Re: factor analysis
Posted by
Art Kendall on
May 03, 2014; 11:57am
URL: http://spssx-discussion.165.s1.nabble.com/factor-analysis-tp5725781p5725782.html
If you are dealing with
scales, you are mainly interested in what is common among the
set of items that are designed to fit that construct. So you
would use the principal axes form of factor analysis not
principal components which tries to account for the common and
unique variance.
Where did the scales and Items come from? If these are well
established scales the main use of a factor analysis is to check
the scoring key.
what did you use for stopping rule? I.e., how did you decide how
many factors to retain?
Did you use varimax rotation?
Did that item load cleanly on the wrong factor, or did it split
with the factor you thought it belonged on?

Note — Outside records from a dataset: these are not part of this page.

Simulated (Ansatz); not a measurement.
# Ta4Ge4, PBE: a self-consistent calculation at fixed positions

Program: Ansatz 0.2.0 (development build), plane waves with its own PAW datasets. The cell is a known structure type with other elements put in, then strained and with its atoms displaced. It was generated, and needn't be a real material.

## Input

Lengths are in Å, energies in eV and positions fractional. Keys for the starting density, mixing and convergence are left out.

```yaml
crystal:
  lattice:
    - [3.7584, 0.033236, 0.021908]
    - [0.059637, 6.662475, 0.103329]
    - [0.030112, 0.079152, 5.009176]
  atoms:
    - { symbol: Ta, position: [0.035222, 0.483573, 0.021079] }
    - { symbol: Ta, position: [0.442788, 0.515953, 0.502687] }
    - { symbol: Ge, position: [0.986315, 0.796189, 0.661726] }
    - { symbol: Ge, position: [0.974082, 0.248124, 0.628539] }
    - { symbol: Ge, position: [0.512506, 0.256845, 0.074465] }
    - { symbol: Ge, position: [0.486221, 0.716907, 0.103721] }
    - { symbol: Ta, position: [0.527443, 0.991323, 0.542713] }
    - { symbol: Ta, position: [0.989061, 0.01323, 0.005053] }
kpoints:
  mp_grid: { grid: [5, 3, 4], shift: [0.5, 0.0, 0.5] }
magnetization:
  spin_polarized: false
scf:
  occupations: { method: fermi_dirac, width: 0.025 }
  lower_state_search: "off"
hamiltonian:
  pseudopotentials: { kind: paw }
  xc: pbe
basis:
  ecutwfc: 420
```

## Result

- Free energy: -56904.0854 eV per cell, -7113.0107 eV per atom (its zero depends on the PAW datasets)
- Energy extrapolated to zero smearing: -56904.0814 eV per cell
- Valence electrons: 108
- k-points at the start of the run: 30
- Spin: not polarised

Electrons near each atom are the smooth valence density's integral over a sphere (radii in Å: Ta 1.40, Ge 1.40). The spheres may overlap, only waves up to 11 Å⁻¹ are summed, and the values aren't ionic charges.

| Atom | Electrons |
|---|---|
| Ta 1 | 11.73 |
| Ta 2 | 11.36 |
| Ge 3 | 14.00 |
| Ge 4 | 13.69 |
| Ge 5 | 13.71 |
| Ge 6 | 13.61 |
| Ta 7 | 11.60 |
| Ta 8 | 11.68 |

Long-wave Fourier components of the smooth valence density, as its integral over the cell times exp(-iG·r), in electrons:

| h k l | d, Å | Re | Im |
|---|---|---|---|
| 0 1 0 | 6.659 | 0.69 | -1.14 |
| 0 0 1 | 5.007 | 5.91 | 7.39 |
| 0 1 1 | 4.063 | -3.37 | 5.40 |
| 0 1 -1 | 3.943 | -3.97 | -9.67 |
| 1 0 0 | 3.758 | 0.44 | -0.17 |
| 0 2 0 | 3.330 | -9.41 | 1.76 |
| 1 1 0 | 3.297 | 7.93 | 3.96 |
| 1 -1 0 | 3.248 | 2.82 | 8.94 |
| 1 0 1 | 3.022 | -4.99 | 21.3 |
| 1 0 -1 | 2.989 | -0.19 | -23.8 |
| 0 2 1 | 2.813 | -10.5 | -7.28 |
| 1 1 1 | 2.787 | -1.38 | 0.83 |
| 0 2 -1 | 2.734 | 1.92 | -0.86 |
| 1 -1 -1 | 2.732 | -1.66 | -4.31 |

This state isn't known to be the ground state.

Is your group of respondents much different from the group(s) the
scales were originally established on?
How many respondents do you have? Did the scale developers have
large sets of respondents?
Art Kendall
Social Research Consultants
On 5/3/2014 3:54 AM, vonvon [via SPSSX Discussion] wrote:
I have a likerts scale with 5 questions for each
variables. I have 6 variables in total including the DV. I ran the
principle component analysis and my items loaded to the component
is did not belong to.(eg: Q1 should be in the component 1 but the
result showed in component 2)
Am I run the test wrongly or is that any other way to test factor
analysis?
Any question is that correct to run the variable one by one or is
it a must to run all the variables together?